The Curious Case of Coos County - Log Off

The Curious Case of Coos County - Log Off
Photo by Joe Green / Unsplash

In previous posts about the Curious Case of Coos County I outlined the various methods the County Clerk used to deny access to basic election information. This post continues that assertion with how they redacted election logs so that they were completely useless in determining if a clean election was run.  

Coos County uses Clear Ballot systems to count ballots returned to the Elections Office. Those systems use two scanners attached to two laptops (Scan Stations) which read the ballots and turn them into ballot images which are then stored on a third computer called a Scan Server. The Scan Server is used to look at those images and determine the voters intent. The election workers use a web interface on an internal network to control the Scan Server functions. Every action the election worker does, and the system does, is logged in two log files; the web activity log (WAL) and the election activity log (EAL). This is an overly simplified explanation but will suffice for the topic of this post.

In May of 2021 a public records request (PRR) was made to get the WAL and EAL files for the November 2020 General Election. In June of that year they responded but instead of providing the log files in the normal CSV (comma separated values) format they provided PDF (portable document format) files which makes extracting the data in usable manner next to impossible.  

The delay in responding to the request was attributted to them having the Legal Office Manager cull through all the log records and redacted them for security reasons. The exact wording of the response was...

Please note that the IP addresses were redacted persuant to ORS 192.345(23) as having the potential to compromise security.

No slight to the Legal Office Manager but how would that person know what a security concern for an election system log might be? How far up the food chain did this command come from and what were the instructions?

Removing, or redacting, IP addresses implies that addresses from outside the internal network had been accessing the computers inside the supposedly secure and inaccessible network. They repeatedly state that their election computers are secure and not connected to any other network and certainly not the internet. There is no way to prove this claim unless someone can review the logs to see for themselves.

If it were just the IP addresses that had been redacted then the logs still would have been usable to determine if the proper steps had been executed during the election run. The logs would normally show when ballots were designed, when systems were setup, when counters were zeroed, when the scans started, etc. That was not the case with these logs. So much data was removed as to make them unusable for any analysis whatsoever.

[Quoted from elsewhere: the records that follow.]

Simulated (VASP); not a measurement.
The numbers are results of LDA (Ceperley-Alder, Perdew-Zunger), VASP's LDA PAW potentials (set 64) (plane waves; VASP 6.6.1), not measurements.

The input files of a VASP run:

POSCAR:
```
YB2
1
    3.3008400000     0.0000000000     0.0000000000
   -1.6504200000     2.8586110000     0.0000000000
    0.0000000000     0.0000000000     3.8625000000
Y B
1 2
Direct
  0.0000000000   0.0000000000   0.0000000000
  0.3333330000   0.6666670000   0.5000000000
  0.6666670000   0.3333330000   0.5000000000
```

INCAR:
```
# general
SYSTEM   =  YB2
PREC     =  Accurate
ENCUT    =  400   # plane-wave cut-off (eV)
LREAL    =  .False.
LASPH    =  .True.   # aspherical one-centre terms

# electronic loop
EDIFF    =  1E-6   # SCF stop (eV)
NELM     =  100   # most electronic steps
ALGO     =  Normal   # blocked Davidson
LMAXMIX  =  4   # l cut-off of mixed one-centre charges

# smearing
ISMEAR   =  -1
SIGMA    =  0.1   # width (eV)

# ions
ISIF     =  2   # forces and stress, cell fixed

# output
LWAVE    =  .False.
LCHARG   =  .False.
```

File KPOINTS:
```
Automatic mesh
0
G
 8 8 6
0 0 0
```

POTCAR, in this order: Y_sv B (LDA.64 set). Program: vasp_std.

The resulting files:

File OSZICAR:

In the process of working on this problem I asked other election integrity people if they had received WAL and EAL files for Clear Ballot systems from other counties. They had and were willing to give me copies so that I could compare the differences.  

Election Activity Logs

Let us begin with the Election Activity Log, or EAL, file I was given by Coos County. It starts off normally with all the ID sequence numbers going in an expected numerical order.

Coos EAL page 1

Then 132 pages later we get this...

Coos EAL page 133

The date jumps from ID 380553 with time stamp 2020-09-10 11:26:11 to ID 380554 with a time stamp of 2020-11-20 06:51:29. The ID number designates the sequence number of the log entry. That means there were no log entries removed due to redaction because the numbers are in sequence.

Does this mean the system was not running from weeks before the election until well after the election?  

No.  

If that were the case then the election was not run at all on this system. What this implies that logging was turned off on September 10th and then turned back on on November 20th.

The final curious thing about this report is that the request for the log files was filed in May of 2021 but the header in this report file says it was generated on December 3rd, 2020.  It might be they just handed over a previously run request, but it is a bit odd.

Web Activity Logs

So lets move on to the Web Activity Log, or WAL, file. This is what a normal WAL file looks like...

Image of partial normal WAL file

Notice that it has columns for Time, Source, Election, User, Machine, Severity, Message and URL. This is just the first dozen, or so, lines from a log file that has tens of thousands of entries.  

Now lets look at the WAL from Coos County...

Coos WAL page 1

That's it.  That's all of it.  

Notice it only has columns for Time, Election, User, Machine and Message.  There are supposed to be 22,221 entries but there are only twenty shown.  

Check out how the time stamp jumps from 2020-09-09 14:13:08 to 2020-11-20 11:33:23 then back to 2020-11-03 22:54 then forward again to 2020-11-20 11:07.  Correct log entries would be in time sequential order.  There are no log entries from September 9th until the two, only two, entries for November 3rd then nothing until November 20th.  This is not a true log file but a not-so-clever ruse to make it look like they are complying with the PRR.

Things that make us curious...

  • The log files were redacted for security reasons.  It is only a security issue if you have your systems open to the outside World.
  • The redaction demand order was probably from higher up the command chain than the Elections Office, County Clerk or County Counsel.
  • The election activity log files had a time stamp jump that implied logging was turned off.
  • The web activity logs had columns removed.
  • The web activity log had time stamps that jumped forward and backwards when normal log files go in time sequential order.

The sheer number of odd instances has us scratching our heads once again in the Curious Case of Coos County.